Implementation of Traclus for 2-D trajectories


License
MIT
Install
pip install traclus_impl==0.99

Documentation

traclus_impl

Purpose

This is a Python implementation of the Traclus algorithm. It works for 2-D trajectories.

This was written for a senior project that involved clustering GPS trajectories of pedestrians on a school campus; I found that this worked well for that. Other implementations of Traclus exist, but I didn't see one in Python and thought this could be useful for my project and possibly elsewhere. This traclus implementation should functionally work, but it has room to be sped up. Note that if you are able to use the rtree python package, then clustering can use an r-tree for neighbor queries instead of quadratic lists.

Install

The easiest way to install is with pip install traclus_impl.

Installing with rtree

If you're able to install rtree, then clustering can use an Rtree instead of plain list searching. "rtree" is listed as a dependency in the optional-requirements.txt file, but it will not get included by default. See https://pypi.python.org/pypi/Rtree/ for installation.

Usage

To run the Traclus algorithm, run traclus_impl.main.py, passing it the name of an input file and output file. The input file contains a json object with parameters to traclus and the raw trajectories. See "traclus_impl.integ_tests.raw_campus_trajectories.txt" for an example input file. The output file will contain a json list of representative trajectories. Optionally, provide names of files to dump the output from the partitioning and clustering stages too.
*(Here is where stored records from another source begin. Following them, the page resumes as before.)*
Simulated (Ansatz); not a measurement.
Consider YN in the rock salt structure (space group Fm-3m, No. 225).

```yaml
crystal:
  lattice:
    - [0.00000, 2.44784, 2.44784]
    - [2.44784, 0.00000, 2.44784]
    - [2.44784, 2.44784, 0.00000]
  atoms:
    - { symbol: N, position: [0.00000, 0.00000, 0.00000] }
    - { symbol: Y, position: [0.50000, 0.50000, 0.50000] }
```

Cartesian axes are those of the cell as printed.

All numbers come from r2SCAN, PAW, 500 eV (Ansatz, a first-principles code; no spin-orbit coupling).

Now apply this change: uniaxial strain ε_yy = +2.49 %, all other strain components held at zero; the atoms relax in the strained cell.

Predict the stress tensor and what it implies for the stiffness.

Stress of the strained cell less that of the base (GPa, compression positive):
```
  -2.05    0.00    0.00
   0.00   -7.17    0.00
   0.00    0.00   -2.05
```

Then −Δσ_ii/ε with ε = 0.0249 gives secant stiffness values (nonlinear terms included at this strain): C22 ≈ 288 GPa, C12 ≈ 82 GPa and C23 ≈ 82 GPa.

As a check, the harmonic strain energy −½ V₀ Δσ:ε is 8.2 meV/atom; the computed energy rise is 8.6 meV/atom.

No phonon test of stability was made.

Example: navigate to directory where traclus_impl.main.py is and run "python main.py -i ./raw_traj_input -o ./traclus_output

Note that the actual entry point function of the real computation is "run_traclus" in traclus_impl.coordination.py. The "run_traclus" function takes Traclus arguments and a list of trajectories. The list of trajectories input to "run_traclus" is a list of traclus_impl.geometry.Point objects, and it returns a list of representative line segments as this same type of object.

main.py only parses arguments to traclus, calls run_traclus, and writes them to a file. It is mostly just an example of a way to use the "run_traclus" function.

The best example of complete usage is the test in "traclus_impl.integ_tests.campus_trajectories_processing_test.py".

Parameters

The parameters to this mostly match up to what's in the paper, but this allows you to be a little more specific.

  • epsilon: Same as description in the paper.
  • min_neighbors: Minimum number of neighboring line segments for a line segment to be considered a "core line sigment" (as described in the paper). See "Definition 5" in the paper.
  • min_num_trajectories_in_cluster: Minimum number of participating trajectories in a cluster after clustering is done in order for the cluster to be kept. See "Definition 10" in the paper.
  • min_vertical_lines: Same as the "MinLns" parameter described in the representative trajectory generation algorithm of the paper.
  • min_prev_dist: The smoothing parameter described in the representative trajectory generation algorithm of the paper.

Intermediate output hooks

The "run_traclus" function in traclus_impl.coordination.py optionally takes hooks for the output of the partitioning stage and clustering stage. The hook functions for these in main.py and the "traclus_impl.integ_tests.campus_trajectories_processing_test.py" tests show some example usage.

Note that the clusters passed to the clusters output hook include all clusters formed, before filtering out the ones that didn't have enough unique trajectories. In my project, I used this to find the "entropy" with Formula 10 in the paper.

parameter estimation

There is code for simulated annealing and computing "entropy" based on formula 10 in the paper. This uses the simmanneal python package to do this. The code for it is in parameter_estimation.py. An example is in the traclus_impl.integ_tests.parameter_estimation.simulated_annealing_tests.py test. In my project, I ran simulated annealing with the clusters_output hook computing the entropy on each step, and had decent results.

Running the tests.

Tests exist under the traclus_impl.tests and traclus_impl.integ_tests. To run all of the tests from the commandline (assuming the package is installed), navigate to the package's root and run: python -m unittest discover -p "*_test*.py" If using bash, run the ./tests.sh to run tests without it needing to be installed (but it's dependencies do). Note that a message will appear on stderr telling whether or not rtree is being used. If it's not installed, the rtree tests are skipped.

Notes on the code

  • A lot of this was just me messing around with unit testing and manual mocks, which explains a lot of the passing of functions as parameters that you might find when looking at the code.

  • The distance function math is in distance_functions.py and geometry.py

  • in coordination.py, "run_traclus" first removes points in the trajectories that are too close, and then calls "the_whole_enchilada", which runs traclus. Zero-length line segments need to be removed first just to let everything else run smooth.

Notes on Performance

  • Currently, the main bottleneck seems to be the quadratic clustering, and future work includes improving this. For some larger trajectory sets such as the elk file under integ_tests/deer_tests, this implementation will take a very long time.
  • traclus_impl.integ_tests.deer_tests.run_traclus.py is mostly used for profiling this traclus implementation on the trajectories in that folder.